Still, after dozens of hearings and modifications, the project was approved by the Planning Commission. But of course it was then appealed by members of the canyon association to the City Council, which heard it last week and denied the appeal.
Finally, end of story, game on, and we get housing for 30 promising artists collaborating in a shared work space, further sustaining our legacy of nurturing artists in a town that is impossibly expensive for all but the most successful of them.
Win. Or so we thought.
This week, in a desperate Hail Mary, the opponents are crying foul, saying that the whole project must be annulled because Linda Dietrich, one of the planning commissioners, should have recused herself from voting because it was a clear conflict of interest.
Here's what they sent our city officials: "All of our City Council members, all of our appointed planning and arts commissioners, plus our DRB [Design Review Board] are forewarned that criminal charges can be filed, sanctions (fines and jail time) are possible in these instances of intentional fiduciary lapses. The state takes the oaths of these members seriously; breach of those oaths has consequences."

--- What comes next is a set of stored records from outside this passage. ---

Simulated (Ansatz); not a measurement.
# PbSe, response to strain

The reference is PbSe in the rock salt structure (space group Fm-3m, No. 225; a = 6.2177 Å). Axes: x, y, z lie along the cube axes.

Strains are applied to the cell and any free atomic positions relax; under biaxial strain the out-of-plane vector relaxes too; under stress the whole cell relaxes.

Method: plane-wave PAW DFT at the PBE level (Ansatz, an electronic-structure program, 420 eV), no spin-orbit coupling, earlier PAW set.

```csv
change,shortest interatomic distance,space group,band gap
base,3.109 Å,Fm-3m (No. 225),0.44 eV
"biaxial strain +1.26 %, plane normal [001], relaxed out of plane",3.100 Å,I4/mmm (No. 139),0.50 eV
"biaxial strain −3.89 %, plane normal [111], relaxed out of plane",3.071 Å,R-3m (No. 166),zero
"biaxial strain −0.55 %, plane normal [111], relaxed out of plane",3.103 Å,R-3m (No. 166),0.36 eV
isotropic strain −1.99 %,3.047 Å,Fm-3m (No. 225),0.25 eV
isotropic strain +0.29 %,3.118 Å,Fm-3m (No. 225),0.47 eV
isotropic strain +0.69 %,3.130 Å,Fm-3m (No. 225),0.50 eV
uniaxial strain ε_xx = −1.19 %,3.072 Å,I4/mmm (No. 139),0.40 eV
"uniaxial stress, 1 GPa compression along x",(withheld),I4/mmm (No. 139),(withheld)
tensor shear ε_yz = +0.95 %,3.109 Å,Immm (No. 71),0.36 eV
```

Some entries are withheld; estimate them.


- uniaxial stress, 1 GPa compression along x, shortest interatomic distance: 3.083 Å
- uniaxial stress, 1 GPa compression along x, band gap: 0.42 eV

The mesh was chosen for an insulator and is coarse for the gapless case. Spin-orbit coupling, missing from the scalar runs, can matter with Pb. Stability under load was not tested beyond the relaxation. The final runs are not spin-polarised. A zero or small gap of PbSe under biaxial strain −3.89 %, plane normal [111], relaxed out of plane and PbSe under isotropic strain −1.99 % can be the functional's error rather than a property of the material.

Wow, so Dietrich could be fined and sent to jail over this breach of her voluntary, unpaid job? Who would want to even answer to those charges?
Dietrich is a dedicated public servant who served on the Arts Commission and the artist live-work task force to help find affordable housing. She remarked off-handedly at a meeting that she has a prejudice because she was on the Arts Commission, and has thus supported this project from the beginning.